Blog | Obama has (maybe unwisely) bombed 7 Middle Eastern countries. Will bombing one more (Iran) make him seem ‘strong’?
Today is the day a solid framework for an agreement with Iran on its nuclear program is supposed to come together. I’m hoping something does, because if it doesn’t, we get closer to yet another war in the Middle East.
The U.S. waring in that region hasn’t turned out well for more than three decades. Why should we believe more bombing would change things now?
Remember, we secretly undermined a democratically-elected government in Iran decades ago.
We helped Iraq - and Saddam Hussein - in its fight against Iran.
We kicked Iraq out of Kuwait.
We helped what would become the Taliban - including Osama bin Laden - kick the Soviets out of Afghanistan.
We launched a full-scale war in Afghanistan after the 9-11 attacks.
We later risked a war, or at least a deadly skirmish with Pakistan, to capture and kill our former ally - Osama bin Laden.
We launched a full-scale war against Iraq and captured our old ally - Saddam Hussein - who was later hanged.
We launched a partial, short war in Libya.
We’ve launched a persistent drone war and have bombed 7 Middle Eastern countries during the Obama administration, even as we scaled back boots on the ground in Iraq and Afghanistan.
And during that entire period, our CIA and Special Forces have been doing all sorts of things under the radar of which we never have a full accounting for.
Related: Iraqi militias traveling to Yemen to fight U.S. backed coalition
That has meant the spending of trillions of dollars in that region, and a loss of life that’s too high to even imagine.
And for all of that, what has it gotten us?
And despite all of that, there are many people claiming we need to do more bombing and even attack Iran. Huh?
That doesn’t even include other realities on the ground. If we fight ISIL in Syria, we are having a dictator in Syria. If we fight ISIL in Iraq, we are helping Iran.
If we get too involved in the conflict with air strikes, some Islamic sects, potential U.S. allies, will back off.
No matter what we do in that region, blowback is likely. Think about it this way: We went all in in Iraq and that didn’t turn out well. We went partially in the Libya conflict, now a civil war is brewing there. In Yemen, we went the drone and special ops route, and there is a growing conflict there.
When will we realize that, because of the complexity of the region, no matter how wonderful the U.S. military is, it’s not the answer?

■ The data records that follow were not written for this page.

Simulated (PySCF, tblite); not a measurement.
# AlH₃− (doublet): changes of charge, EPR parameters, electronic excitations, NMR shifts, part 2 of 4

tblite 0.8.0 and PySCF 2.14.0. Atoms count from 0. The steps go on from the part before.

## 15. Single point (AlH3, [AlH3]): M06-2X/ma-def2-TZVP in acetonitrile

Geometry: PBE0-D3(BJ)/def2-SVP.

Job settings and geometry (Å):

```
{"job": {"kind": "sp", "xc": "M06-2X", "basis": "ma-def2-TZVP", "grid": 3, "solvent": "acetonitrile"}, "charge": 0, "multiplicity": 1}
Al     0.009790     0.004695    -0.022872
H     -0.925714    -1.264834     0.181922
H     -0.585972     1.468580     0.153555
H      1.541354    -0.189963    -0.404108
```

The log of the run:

And though we are the globe’s lone Super Power, we can’t control everything, make them turn out the way we like. Why can’t we see that?
If this is what an anti-war presidency looks like to you, you're detached from reality:
Nobody will say that they want US troops on the ground to fight Isis, of course, since public support for such action is crumbling .
But as the Council on Foreign Relations’ Douglas Dillon Fellow Micah Zenko tweeted recently, “If 30 years of US as military hegemon in the Middle East resulted in the region today, why would more suddenly stabilize things?” No one seems to be willing to face the stark fact that US involvement is as much the cause of the instability as it is the alleged solution.
Those clamoring for more war are detached from reality: the US is already escalating – not pulling back – its involvement across the Middle East. In Afghanistan, the president has quietly delayed pulling US troops out of Afghanistan by the end of the year so they can continue special forces raids and drone strikes, despite loudly celebrating the supposed “end” of combat operations during the State of the Union in January . In Iraq, US forces escalated its airstrikes in the so-called battle to re-take Tikrit, which the New York Times editorial board decried as a folly, but received scant scrutiny elsewhere. The Pentagon also confirmed last week that they expect the Isis war to last “3+ years.”
And if you think the United States is sitting on the sidelines in Yemen just because it’s not US planes physically launching the missiles (yet), you should have your head examined. The US has given Saudi Arabia an astronomical $90bn in military equipment and weapons over the past four years and, as the Washington Post reported , it will play a “huge” role in any fighting. US drones are also still patrolling Yemeni skies and even helping Saudi Arabia “decide what and where to bomb”, according to the Wall Street Journal .
This story was originally published March 31, 2015 at 9:46 AM with the headline "Blog | Obama has (maybe unwisely) bombed 7 Middle Eastern countries. Will bombing one more (Iran) make him seem ‘strong’?."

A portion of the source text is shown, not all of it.